Review: The Forgotten Ways – Part One

Handbooks which are published to follow-up (cash in on?) the success of books are in my experience almost always a disappointment. It seems as if the publisher has paid someone to think of some applications and questions that anyone could have thought of for themselves.

The Forgotten Ways Handbook is a clear exception to this rule.

The Forgotten Ways Handbook: A Practical Guide for Developing Missional Churches purchase from Amazon UK purchase from Amazon US by Alan Hirsch with Darryn Altclass (Brazos, 2009) is a follow up to Alan Hirsch’s book, The Forgotten Ways: Recovering the Missional Church purchase from Amazon UK purchase from Amazon US. I would go as far to say the handbook is better than the original book! The core content of the book is summarized at the beginning of the chapter (so all that organizational theory is thankfully missing) and this is then followed by genuinely helpful and insightful ideas. This is a great book for anyone leading missional communities or wanting to move in that direction. I was recently asked in a couple of comments how to create a missional culture. The Forgotten Ways Handbook is a great place to start.
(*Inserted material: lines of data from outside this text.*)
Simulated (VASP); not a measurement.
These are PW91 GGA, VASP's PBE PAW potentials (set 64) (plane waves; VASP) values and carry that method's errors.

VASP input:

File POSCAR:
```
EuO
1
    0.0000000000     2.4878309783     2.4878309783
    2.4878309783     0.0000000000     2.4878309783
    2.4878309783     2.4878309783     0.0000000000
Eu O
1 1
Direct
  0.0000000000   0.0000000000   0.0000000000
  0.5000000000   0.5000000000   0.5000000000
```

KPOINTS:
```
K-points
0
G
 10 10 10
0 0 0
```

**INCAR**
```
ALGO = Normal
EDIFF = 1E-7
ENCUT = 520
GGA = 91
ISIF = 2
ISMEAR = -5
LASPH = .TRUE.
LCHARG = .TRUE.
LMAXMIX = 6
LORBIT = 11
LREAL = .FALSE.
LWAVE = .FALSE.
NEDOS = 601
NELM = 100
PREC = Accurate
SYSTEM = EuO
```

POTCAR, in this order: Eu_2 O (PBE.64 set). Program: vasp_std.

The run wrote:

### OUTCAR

I’m going to post some extracts over the next few days to whet your appetites …

‘Given our current state of knowledge and how we gain it, we have to shift from trying to think our way into a new way of acting to the process of acting our way into a new way of thinking.’ (20)

‘Identify the core value you wish to integrate, and state it clearly. Once the idea is clear, work together to ask the question, “What action, if applied, will most consistently embody this core value in the organization?”’ (23)

‘As a faith community, evaluate everything you do – all your programmes, gathering, ministries, and so on. Ask whether you think this is what Jesus would be doing if he were in your context, Is this how Jesus would go about incarnating the kingdom in your area?’ (45)

‘Here are a few questions each missionary group can ask and reflect upon periodically. This will help the group assess whether they are embracing the mission potential of proximity, frequency, and spontaneity.

Q.         Are we in close proximity with those we feel called to? Give example of proximity.

Q.         Are we spending regular time with these people? Give example of frequency.

Q.         Are we too busy to develop meaningful relationships? Give example of spontaneity.’ (97)

Bookmark and Share


15 thoughts on “Review: The Forgotten Ways – Part One

  1. Tim,

    I am very tempted to get this book. The last bit about the example of spontaneity is gold. A great reminder to think in faith community and fostering relationships.

  2. Are these available in the US? I loved the book, this would be a sweet addition for our church to take others through and build that culture here. Thanks Tim!

  3. Appreciate the review, Tim.

    Alan’s work – together with that of his regular writing buddy and fellow missional dude, Mike Frost – has given us some of the clearest & most articulate assesments of what it means to be corporately & individually missional, so this book will surely be a great addition. The Forgotten Ways was excellent, so I look forward to eventually getting hold of a copy of the Handook.

    They’ve avoided the trap of trying to give us a formula, but rather tried to switch us on to the person of Jesus and the Mission of God.

    Thanks again, Mission-Al & Frosty! ;-)



  4. Tim, I’m sorry I have to do this, but I wanted to comment/ask you a question about some old posts of yours, but the comments were turned off. I couldn’t find your email address, so I figured this is the only way to do it!

    I just read all of the posts in your series, “a dialogue on sermons.” Very challenging and thought-provoking! I must admit that much of my thinking about church and sermons is based more on tradition and presuppositions than on the NT. However, there were a few points that were mentioned briefly in your exchanges that I’d like to hear your thoughts on.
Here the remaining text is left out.